Cut the Leash-Let Your Imagination Run Wild
Writing Tips

Cut the Leash-Let Your Imagination Run Wild

“But, I nearly forgot you must close your eyes,

 otherwise…you won’t see anything.”

~The White Rabbit in Lewis Carroll’s Alice’s Adventures in Wonderland

When I was a child, I had the most extraordinary imagination. I created entire worlds in my mind and populated them with all kinds of interesting people.

Good, bad, evil, proud, strong, weak, defenseless, or defenders.

As I look back, I wish I had begun writing down my daydreams starting when I was around two. There were times I couldn’t wait to go to bed so I could continue the adventures with my imaginary friends.

But something strange happened when I entered the world of adults. I joined the police department, and literally, for twenty years, my imagination deserted me. I can honestly say I neither daydreamed nor remembered any dreams after I’d gone to bed. And the funny thing was, I wasn’t aware my friends had packed up and left.

About a year after I retired, a face popped into my mind. The young woman, who’d never before appeared in any of my worlds of make-believe, peeked around a corner as if asking whether it was safe to come out. When I mentally nodded, she stepped into the open, and a farm complete with packs of hounds and stables of horses blossomed around her. Other characters shyly followed her into my heretofore stagnant imagination as though unsure if I wanted to once again follow them around and report on their lives full of meaning and joy or, as in the case of the young woman, remembered pain.

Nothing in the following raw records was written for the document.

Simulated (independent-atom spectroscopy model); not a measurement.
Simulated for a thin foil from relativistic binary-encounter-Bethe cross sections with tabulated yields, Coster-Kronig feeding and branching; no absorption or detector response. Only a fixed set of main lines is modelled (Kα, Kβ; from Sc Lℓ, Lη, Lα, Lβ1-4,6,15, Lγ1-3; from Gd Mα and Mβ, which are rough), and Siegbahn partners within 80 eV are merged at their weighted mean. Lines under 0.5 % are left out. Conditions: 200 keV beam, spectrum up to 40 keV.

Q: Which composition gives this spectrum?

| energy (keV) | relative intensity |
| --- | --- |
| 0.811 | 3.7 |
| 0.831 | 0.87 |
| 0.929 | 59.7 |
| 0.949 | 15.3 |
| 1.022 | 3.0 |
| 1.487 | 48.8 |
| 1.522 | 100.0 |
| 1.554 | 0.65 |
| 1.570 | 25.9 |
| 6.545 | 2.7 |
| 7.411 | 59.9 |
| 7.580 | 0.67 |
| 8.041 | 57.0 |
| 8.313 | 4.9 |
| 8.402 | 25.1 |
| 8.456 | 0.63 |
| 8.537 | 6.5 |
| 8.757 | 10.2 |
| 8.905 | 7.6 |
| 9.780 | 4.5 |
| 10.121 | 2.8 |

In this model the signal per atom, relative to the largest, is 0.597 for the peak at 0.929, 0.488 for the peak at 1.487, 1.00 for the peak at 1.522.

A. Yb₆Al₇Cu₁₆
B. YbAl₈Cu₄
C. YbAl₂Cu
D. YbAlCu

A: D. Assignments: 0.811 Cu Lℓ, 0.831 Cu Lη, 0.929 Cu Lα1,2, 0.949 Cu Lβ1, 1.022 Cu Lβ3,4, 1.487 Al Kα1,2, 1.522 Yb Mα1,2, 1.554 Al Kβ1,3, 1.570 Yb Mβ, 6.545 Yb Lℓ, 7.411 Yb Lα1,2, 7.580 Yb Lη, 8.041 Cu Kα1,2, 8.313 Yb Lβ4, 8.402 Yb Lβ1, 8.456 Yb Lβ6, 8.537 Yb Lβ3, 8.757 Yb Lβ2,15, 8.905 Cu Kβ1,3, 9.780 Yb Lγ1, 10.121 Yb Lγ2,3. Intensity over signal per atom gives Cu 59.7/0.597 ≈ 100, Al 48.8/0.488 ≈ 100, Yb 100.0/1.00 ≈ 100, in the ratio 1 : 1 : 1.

Over the next two months, this young woman’s story poured out of me. I’d wake up in the middle of the night with entire chapters already written in my head. I had to immediately pull out my computer and write down what had happened in her world while I slept. At times, it felt as though another person was writing the story through me, and because that character dared to peek around the corner, the psychological suspense The Door at the Top of the Stairs was born.

I do have a point to all this. 😄

I’m telling you the story of my fully formed and then fully suppressed imagination as a cautionary tale. Never take your characters for granted, or they might leave, possibly for the next twenty years. Nurture them. Revel in their rich, passionate, sad, or difficult lives, but take the time to nurture them. Allow new ones to come and put old ones in their graves, but always cherish those moments when you can close your eyes and see.